Monday, March 28, 2011

OPEC boost pushes tanker cargoes to record-shipper

* VLCC fixtures at 5-yr high as OPEC pumps more: Heidmar

* Fixtures should fall in April on Japan crisis-Shipper

* Gulf producers still delaying Japan-bound cargoes

* Radiation fears in Japan give tanker operators pause

* Shippers foresee oil demand rising for power generation

By Joshua Schneyer

NEW YORK,(Reuters) - Global fixtures for Very Large Crude Carriers (VLCC), or tanker ships that carry around 2 million barrels each, rose to a five-year high of 125 in March as OPEC pumped more crude, Norwalk, Connecticut-based tanker operator Heidmar told Reuters on Thursday.

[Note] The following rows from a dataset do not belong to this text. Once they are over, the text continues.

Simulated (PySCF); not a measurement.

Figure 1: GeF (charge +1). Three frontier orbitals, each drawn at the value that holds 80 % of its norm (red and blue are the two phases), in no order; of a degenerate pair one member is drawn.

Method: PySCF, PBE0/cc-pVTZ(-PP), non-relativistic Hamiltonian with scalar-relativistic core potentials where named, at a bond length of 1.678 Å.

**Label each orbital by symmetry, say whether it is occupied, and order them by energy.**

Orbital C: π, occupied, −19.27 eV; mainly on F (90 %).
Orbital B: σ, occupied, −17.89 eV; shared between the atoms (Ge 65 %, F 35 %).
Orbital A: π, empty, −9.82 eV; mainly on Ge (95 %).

The number of fixtures is likely to fall significantly in April, however, as key refineries in the world's No. 3 crude importer Japan remain offline following the country's devastating earthquake and tsunami on March 11.

"Saudi Arabia especially appears to be producing a lot more crude and that has helped push the number of fixtures up," said Heidmar vice president Per Heilmann on the sidelines of a shipping conference in New York.

"But the number in April will probably fall with less crude headed for Japan since some of its refineries are idled."

Shipping sources had told Reuters that VLCC fixtures likely hit a record in March.

Shippers say the increase in fixtures doesn't necessarily equate to big profits for ship operators, since charter rates have been depressed by the large number of available VLCCs -- in part due to a sharp reduction in offshore crude storage -- and expensive bunker fuel has also eaten into profits.

Another tanker operator, George Saroglou of Tsakos Energy Navigation, said Japan's disaster is bearish in the near-term for crude carriers, since large Middle East Gulf producers, including Saudi Arabia, have delayed or stopped new crude shipments to Japan until the situation in its ports become more clear.

"This is bearish for now. Japan has less need to import crude for the time being," Saroglou said in an interview at the Capital Link Shipping Forum in New York.

"But over time with much of its nuclear power capacity offline we should see Japan taking bigger imports of crude, LNG, fuel oil and diesel."

Saroglou forecast that a resumption in large volume crude cargoes from the Middle East Gulf to Japan could come at the end of March.

"The Japanese are very efficient, so I expect the recovery will come soon," he said.

However, shippers also said that tanker sailings to Japan could remain heavily curtailed in the near term due to fears of radiation on the country's eastern coast. Already several operators have stopped sailing to major ports like Tokyo Bay and Yokohama

"We aren't going there," said Tobias Konig, managing director of ship operator American Feeder Lines.

"Unfortunately the radiation crisis is ongoing, and shippers do not want to risk a contaminated ship."

On a global scale, however, tanker cargoes may see a boost in the future as several countries consider halting or delaying nuclear power projects, which could necessitate higher volumes of oil product shipments to guarantee power generation, Konig said.